On 22 March 2017, the Supreme Court handed down judgment in FCA v. Macris. The case turned on the meaning of the word “identifies” in section 393 of the FSMA. The Court favoured a restrictive definition. The effect is that notices will not need to be served on, and representations invited from, as many individuals as might otherwise have been the case. The FCA will be breathing a collective sigh of relief, but persons connected to investigations will be concerned about exposure to reputational risk.
By way of background, within JP Morgan Chase, there was a unit known as CIO International, which managed excess deposits. This included a portfolio of traded credit investments called the Synthetic Credit Portfolio. Mr Macris was head of the unit in London. In July 2012, JP Morgan announced that the portfolio had lost $5.8 billion, rising to $6.2 million by the end of the year. The case gained notoriety, with a trader becoming known as the “English Whale”. The FCA investigated the bank for various irregularities. In due course, a regulatory settlement was agreed, under which the bank paid a penalty of £137.61 million.
Under the FSMA, the FCA is required to serve three notices on a firm or person under investigation, namely a warning notice, decision notice and final notice. Where a regulatory settlement is agreed, as in this case, such notices must still be given, but the practice is to serve them simultaneously. The FCA is required to publish the decision notice and the final notice.
Under section 393 of the FSMA, if a person other than the recipient (the recipient being the person under investigation) is identified in a warning notice, and the notice is prejudicial to that person, he must be given a copy of it. He must also be given a reasonable period of time within which he may make representations to the FCA. In this case, Macris did not have any such opportunity to make representations before publication of the decision notice and final notice.
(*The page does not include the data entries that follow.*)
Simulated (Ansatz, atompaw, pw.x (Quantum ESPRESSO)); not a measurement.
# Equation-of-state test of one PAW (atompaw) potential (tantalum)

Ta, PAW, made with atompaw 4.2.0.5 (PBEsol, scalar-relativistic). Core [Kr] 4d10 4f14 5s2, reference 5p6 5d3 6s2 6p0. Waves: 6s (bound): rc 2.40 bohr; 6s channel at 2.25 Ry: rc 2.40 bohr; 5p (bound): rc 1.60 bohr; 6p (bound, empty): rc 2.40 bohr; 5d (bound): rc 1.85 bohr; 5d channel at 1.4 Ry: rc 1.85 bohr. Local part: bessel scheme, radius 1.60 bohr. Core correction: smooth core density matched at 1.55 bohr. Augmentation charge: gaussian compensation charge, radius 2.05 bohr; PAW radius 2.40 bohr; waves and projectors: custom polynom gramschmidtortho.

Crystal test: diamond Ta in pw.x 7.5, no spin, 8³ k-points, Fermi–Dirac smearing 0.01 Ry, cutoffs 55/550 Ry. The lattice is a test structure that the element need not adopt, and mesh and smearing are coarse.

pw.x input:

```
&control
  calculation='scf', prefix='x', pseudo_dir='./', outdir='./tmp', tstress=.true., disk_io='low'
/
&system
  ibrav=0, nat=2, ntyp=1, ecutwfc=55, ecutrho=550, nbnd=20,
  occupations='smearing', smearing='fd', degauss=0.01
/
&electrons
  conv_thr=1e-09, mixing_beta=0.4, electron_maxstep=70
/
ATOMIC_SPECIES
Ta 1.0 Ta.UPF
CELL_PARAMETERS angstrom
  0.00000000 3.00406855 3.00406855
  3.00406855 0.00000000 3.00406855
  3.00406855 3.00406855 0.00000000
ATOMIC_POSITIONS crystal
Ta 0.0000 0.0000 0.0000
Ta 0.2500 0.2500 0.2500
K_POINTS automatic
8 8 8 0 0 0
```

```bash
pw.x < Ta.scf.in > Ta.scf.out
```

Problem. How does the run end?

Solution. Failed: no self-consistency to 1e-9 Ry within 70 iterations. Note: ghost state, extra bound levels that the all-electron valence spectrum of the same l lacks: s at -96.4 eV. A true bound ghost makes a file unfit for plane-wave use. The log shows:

Mr Macris was not identified by name or job title in the notices. However, “CIO London management” was referred to repeatedly, and he was the only London manager of the unit. There was publicly available information, in the form of a US Senate Committee report, which described his role and named him. Putting all the information together, a person might have deduced that “CIO London management” referred to him.
The Court of Appeal adopted a test from defamation law: Are the words such, as reasonably in the circumstances, would lead persons acquainted with the claimant to believe that he was the person referred to? It held in favour of Macris.
On the FCA’s appeal, the Supreme Court disagreed with this approach and allowed the appeal (by a 4-1 majority). According to Lord Sumption JSC, giving the leading judgment:
“… a person is identified in a notice under section 393 if he is identified by name or by synonym for him, such as his office or job title. In the case of a synonym, it must be apparent from the notice itself that it could apply to only one person and that person must be identifiable from information which is either in the notice or publicly available elsewhere.
However, Lord Sumption put restrictions on the extent to which information publicly available elsewhere may be used:
“… resort to information publicly available elsewhere is permissible only where it enables one to interpret (as opposed to supplementing) the language of the notice. Thus a reference to the “chief executive” of the X Company may be elucidated by discovering from the company’s website who that is… What is not permissible is to resort to additional facts about the person so described so that if those facts and the notice are placed side by side it becomes apparent that they refer to the same person”.
Lord Neuberger put the test in another way. A person is identified if: “(i) his position or office is mentioned, (ii) he is the sole holder of that position or office, and (iii) reference by members of the public to freely and publicly available sources of information would easily reveal the name of that individual by reference to his position or office”.
The conclusions were reached mainly from an examination of the language section 393, combined with large dose of pragmatism. As Lord Neuberger observed, there was “no entirely satisfactory logical basis for justifying any particular conclusion as to the precise point at which one draws the line between [the] two extremes [of the parties’ positions]”. An advantage in the restrictive approach was that the FCA would not be burdened with detective work to uncover the possibility of “jigsaw identification” of a third party.
However, the result will leave many people without any opportunity to make representations before notices are published. This is illustrated by the facts of Macris’ case. A published notice had referred to a telephone conversation during which the “management” was said to have misled the FCA (as described in Lord Wilson’s dissenting judgment). Macris was in fact the relevant party to the conversation. Such allegations were not replicated in notices served during the investigation of Macris as an individual. It seems that he never had the opportunity to counteract such allegations as part of the FCA investigatory process, and never will do.